I enjoy Karthik Subbaraj’s films and admire Suriya as an actor. So, naturally, I was curious about Retro (2025), a film that brings them together. Unfortunately, it turned out to be a disappointment. Retro ends up feeling like a pale mashup of several period gangster films we’ve already seen. Mangoidiots gives it a Rotten rating.
The story is set in the 1960s, first in Thoothukudi and later in the Andaman Islands. A gangster’s wife adopts a young orphaned boy and raises him as her own. The boy, Paari, grows into a tough and capable man. He falls in love with his childhood friend Rukmini, played by Pooja Hegde. This love changes him, and he decides to leave the violent path. Naturally, this does not sit well with his gangster father. How the father and son deal with this rift forms the core of the story.
In parallel, for reasons known only to the director, there is a subplot set on a remote island in the Andamans, ruled by a cruel landlord and his son. This part introduces bizarre elements like (white) tourists paying to watch people being killed in a gladiator-style arena. It reminded me oddly of Squid Game, and I just couldn’t understand how this was passed off as acceptable.

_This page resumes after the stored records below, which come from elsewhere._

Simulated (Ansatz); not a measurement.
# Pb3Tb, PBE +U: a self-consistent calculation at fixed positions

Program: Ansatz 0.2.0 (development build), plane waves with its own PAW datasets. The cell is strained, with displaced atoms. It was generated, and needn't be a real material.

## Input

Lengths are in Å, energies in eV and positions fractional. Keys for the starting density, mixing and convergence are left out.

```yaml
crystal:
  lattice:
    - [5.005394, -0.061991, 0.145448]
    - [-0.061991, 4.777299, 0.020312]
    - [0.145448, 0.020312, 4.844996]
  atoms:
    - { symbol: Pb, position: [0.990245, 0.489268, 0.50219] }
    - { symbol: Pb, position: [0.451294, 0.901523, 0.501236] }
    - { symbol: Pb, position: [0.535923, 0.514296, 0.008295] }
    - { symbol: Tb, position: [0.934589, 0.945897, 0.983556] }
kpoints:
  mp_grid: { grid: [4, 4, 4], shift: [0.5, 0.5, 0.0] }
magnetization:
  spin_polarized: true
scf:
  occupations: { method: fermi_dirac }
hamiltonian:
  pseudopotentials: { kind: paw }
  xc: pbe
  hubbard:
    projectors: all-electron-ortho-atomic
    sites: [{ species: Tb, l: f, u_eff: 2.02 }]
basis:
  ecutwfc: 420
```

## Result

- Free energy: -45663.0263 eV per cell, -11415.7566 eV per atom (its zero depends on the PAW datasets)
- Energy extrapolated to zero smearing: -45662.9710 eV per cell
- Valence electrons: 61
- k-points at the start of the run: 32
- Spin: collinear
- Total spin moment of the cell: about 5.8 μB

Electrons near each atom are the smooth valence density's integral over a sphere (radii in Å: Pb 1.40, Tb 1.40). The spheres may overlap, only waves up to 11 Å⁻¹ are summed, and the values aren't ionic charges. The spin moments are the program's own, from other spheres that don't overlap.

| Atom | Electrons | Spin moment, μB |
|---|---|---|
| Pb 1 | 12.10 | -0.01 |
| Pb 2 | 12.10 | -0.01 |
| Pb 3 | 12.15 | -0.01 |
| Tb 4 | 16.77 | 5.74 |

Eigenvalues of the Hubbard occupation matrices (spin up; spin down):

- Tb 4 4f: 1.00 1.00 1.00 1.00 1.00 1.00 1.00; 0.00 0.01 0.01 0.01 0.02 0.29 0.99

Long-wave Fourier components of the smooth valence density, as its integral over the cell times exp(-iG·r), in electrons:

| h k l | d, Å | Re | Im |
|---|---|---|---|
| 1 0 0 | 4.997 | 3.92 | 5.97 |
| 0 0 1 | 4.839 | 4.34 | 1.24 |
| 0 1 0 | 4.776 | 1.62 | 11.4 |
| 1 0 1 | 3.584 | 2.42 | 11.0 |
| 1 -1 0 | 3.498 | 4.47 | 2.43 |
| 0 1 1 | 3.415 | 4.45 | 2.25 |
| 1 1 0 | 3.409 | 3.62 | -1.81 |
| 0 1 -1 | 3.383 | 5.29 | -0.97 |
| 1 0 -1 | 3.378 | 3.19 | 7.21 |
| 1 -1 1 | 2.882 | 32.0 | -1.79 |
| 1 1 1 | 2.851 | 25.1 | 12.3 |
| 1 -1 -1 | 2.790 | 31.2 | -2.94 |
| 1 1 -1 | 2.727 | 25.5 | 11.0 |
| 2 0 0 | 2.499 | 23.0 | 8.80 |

If this plot sounds engaging, you might enjoy Retro. But for me, it didn’t work. The entire film felt like a stitched-together patchwork of Aayirathil Oruvan (1965), Leo (2023), and bits of Squid Game. I was hoping that the romantic portions between Suriya and Pooja Hegde—highlighted in the trailer—would at least be interesting. Sadly, they came across as clichéd. Pooja looked graceful in her understated costumes, but there was little on-screen chemistry between her and Suriya. Santhosh Narayanan’s background score lifts the energy where possible, but the songs felt like speed-breakers.
Whether it was Jigarthanda, Petta, DoubleX, or the socially charged Iraivi (2016), I’ve admired how Karthik Subbaraj brings something novel to the table—be it in visuals, characters, or staging. With Retro, I was waiting for that spark, but it never came. From start to end, nothing stood out as new or unexpected. That made the experience all the more disappointing.